Latency-Constrained Sparse Pruning

Pruning-based frameworks such as ALCS enforce SIMD-structured group sparsity while directly constraining measured runtime via a piecewise-linear latency model. The optimization is solved by ADMM: $$\min_{W}\;\mathcal L(W) \quad\text{s.t.}\;\mathcal T(W)\le T_\mathrm{budget}$$ Resulting models preserve SIMD efficiency, granting $1.7\times$–$2.7\times$ latency improvements at negligible accuracy loss (Zhao et al., 2021).

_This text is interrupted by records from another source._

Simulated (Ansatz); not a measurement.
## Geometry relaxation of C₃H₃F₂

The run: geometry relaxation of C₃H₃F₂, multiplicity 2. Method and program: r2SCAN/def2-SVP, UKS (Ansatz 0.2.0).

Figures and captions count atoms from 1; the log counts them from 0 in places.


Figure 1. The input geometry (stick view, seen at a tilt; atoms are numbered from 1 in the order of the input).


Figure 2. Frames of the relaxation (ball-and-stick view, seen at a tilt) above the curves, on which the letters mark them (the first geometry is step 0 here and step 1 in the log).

3. Hardware-Informed Latency Models and Empirical Profiling

Latency-aware convolutional design requires accurate, device-specific latency prediction:

• LUTs and On-Device Profiling: Both LANA and MicroNAS rely on compact tables mapping each $$(\text{kernel size}, \text{stride}, C_{\text{in}}, C_{\text{out}})$$ tuple to observed latency, covering the complete convolutional search space on target hardware (Molchanov et al., 2021, King et al., 2023).
• Piecewise Linear Latency Models: For structured sparse convolutions (ALCS), layer latency is modeled as locally linear in the count of nonzeros. Only 11 calibrations per layer suffice for percent-level accuracy in surrogate predictive models (Zhao et al., 2021).
• Analytical and Memory-Aware Models: LASNet introduces a predictor summing data movement and computation latencies:

$\ell = \ell_{\mathrm{data}} + \ell_{\mathrm{comp}}$

Memory hierarchy, compute tiles, activation sparsity, and scheduling strategies are incorporated, allowing stage-wise granularity search to optimize for predicted real-world latency rather than FLOPs alone (Han et al., 2022).

• Empirical Validation: Cross-validation on platforms such as Nvidia Tesla V100, Jetson TX2/Nano, and Cortex-M MCUs demonstrates $<$5% modeling error and successful latency constraint adherence.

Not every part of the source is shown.